No, stick with bulk unless you don't want to go through making bulk. Add culture, stir, wait for 5-10 mins while you prep some other things, and add rennet. You're talking about rather miniscule changes here. Drain before 6.4 and you'll be fine with the tomme.
I'd like to pick this up again, a bit. I recall a conversation somewhere, Francois and Pav, about a "lazy Frenchman," and I think it was to the subject of this thread. I know when I add MC at the rate of, say, 1%, I get an immediate ΔpH of 0.1 or higher. Somewhere else, I recall an optimal of 0.1-0.15, with 0.1 probably better, for alpine styles.
That would mean, I rennet immediately. Pav, haven't seen you much lately but if you're around, what specifically is the reasoning that is the crux of the "lazy Frenchman" debate here? My brewing days are sitting on my shoulders - one
wants a lag, because the lag means yeast aerobic respiration, budding, and all the related byproducts of respiration. That's why we don't pitch in the terminal population density, we want growth, in the fermentor, so we deliberately under-inoculate, to use the term broadly. Isn't it the same here?

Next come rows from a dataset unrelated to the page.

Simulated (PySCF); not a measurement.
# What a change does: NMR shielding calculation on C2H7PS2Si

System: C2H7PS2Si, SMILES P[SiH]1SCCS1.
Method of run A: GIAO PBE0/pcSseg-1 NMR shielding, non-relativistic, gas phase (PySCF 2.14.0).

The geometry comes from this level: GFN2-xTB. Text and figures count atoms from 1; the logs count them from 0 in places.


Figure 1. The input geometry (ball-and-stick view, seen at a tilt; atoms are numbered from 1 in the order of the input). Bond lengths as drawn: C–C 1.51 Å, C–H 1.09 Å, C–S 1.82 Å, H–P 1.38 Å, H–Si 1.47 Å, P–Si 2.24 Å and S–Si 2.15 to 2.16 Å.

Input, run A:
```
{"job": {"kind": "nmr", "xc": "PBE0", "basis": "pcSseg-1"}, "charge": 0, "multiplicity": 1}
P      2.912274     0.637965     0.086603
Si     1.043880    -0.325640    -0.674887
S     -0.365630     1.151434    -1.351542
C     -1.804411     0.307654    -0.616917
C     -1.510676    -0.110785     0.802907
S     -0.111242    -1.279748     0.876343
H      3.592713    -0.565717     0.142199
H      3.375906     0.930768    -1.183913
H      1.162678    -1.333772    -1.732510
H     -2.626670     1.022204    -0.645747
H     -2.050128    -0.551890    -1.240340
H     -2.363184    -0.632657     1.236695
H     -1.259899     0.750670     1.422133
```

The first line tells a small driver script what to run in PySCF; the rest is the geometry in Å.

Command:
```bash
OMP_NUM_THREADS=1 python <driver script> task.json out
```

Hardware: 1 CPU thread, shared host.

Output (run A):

To take extreme examples, if DVI can take upwards of 1 hour or (sometimes, much) more before getting the proper renneting ΔpH, and MC can result in an immediate renneting ΔpH, isn't there a benefit of coming in at a lower MC dosing, say, .5%, resulting in maybe a 1/2 hour lag?
I guess I have to think renneting immediately, and renneting with a lag of
some kind, has to make a difference in the quality of the cheese one ends up with. I'd just appreciate learning more as to why.
Even if the difference are miniscule, what are the differences, here? Pav? Francois?